ISM’s offer to buy, which started in December last year and ended on January 23, attracted more than the target shares. Its acquisition of its own shares was so successful that “a total of 1.4 billion common shares of the outstanding capital stock of ISM were tendered.”

What to do with the excess? As is the practice, ISM said it “only accepted the tendered shares on a pro rata basis.” As a result, the company bought only 1.2 billion shares at P1.52 per share, an acquisition that effectively reduced by 62.6 percent its outstanding shares to 716.2 million from 1.9 billion.

It was not only ISM’s foreign stockholders, who used to own 572.8 million shares, that took advantage of the tender. Even significant insiders led by Eric Recto, chairman of the board, were among the sellers. A posting on the website of the Philippine Stock Exchange showed that Recto and 11 others, also members of the board, sold 437.5 million shares which grossed them P665 million.

With their sale of some of their holdings, they were left owning 182.6 million shares, or 25.5 percent of outstanding shares. The board used to control 620.2 million ISM shares, or 32.4 percent, a dilution of 6.9 percent.

In a public ownership report as of Dec. 31, 2014, ISM listed three significant foreign corporate stockholders that belong to the Ashmore group. These are EMDCD Ltd., which owned 196.6 million shares, or 10.9 percent; Asset Holder PCC No. 2 Ltd.-Ashmore Asian Recovery Fund which owned 376.2 million shares, or 19.6 percent; and AISM BV, which held 180 million shares, or 9.4 percent.

As of Dec.1, 2014, Recto was ISM’s single biggest stockholder. He indirectly owned 433.9 million shares held by Monfortino Holdings Inc., his corporate vehicle. In addition, he directly owned 50 shares. After the tender he still owned 71.8 million shares, or 10 percent, significant enough for him to stay on top of the list of stockholders.

Now let us look at ISM’s financials. ISM was able to make a tender to buy because it had enough retained earnings to make the offer.

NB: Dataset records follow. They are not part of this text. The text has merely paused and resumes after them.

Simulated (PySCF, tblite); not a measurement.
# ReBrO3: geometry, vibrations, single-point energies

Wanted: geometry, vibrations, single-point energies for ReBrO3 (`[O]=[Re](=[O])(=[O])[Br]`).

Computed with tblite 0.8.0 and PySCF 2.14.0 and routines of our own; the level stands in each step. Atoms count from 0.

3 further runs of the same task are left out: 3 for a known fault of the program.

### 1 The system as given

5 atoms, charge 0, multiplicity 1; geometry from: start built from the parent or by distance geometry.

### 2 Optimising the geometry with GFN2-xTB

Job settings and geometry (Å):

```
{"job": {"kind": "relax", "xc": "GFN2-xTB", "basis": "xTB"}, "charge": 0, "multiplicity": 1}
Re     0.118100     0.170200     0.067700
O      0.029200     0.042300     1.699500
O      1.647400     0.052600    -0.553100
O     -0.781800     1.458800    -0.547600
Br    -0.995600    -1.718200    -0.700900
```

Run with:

As of September 30, 2014, it had retained earnings of P1.9 billion, which it almost “wiped” out by spending P1.8 billion, or almost 95 percent, to carry out the tender. Its additional paid-in capital amounted to P455.3 million, which meant it had sold shares at a premium. Since ISM had issued 1.9 billion shares at the par value of P1, in effect, it had raised a total of P2.4 billion from the issuance of shares.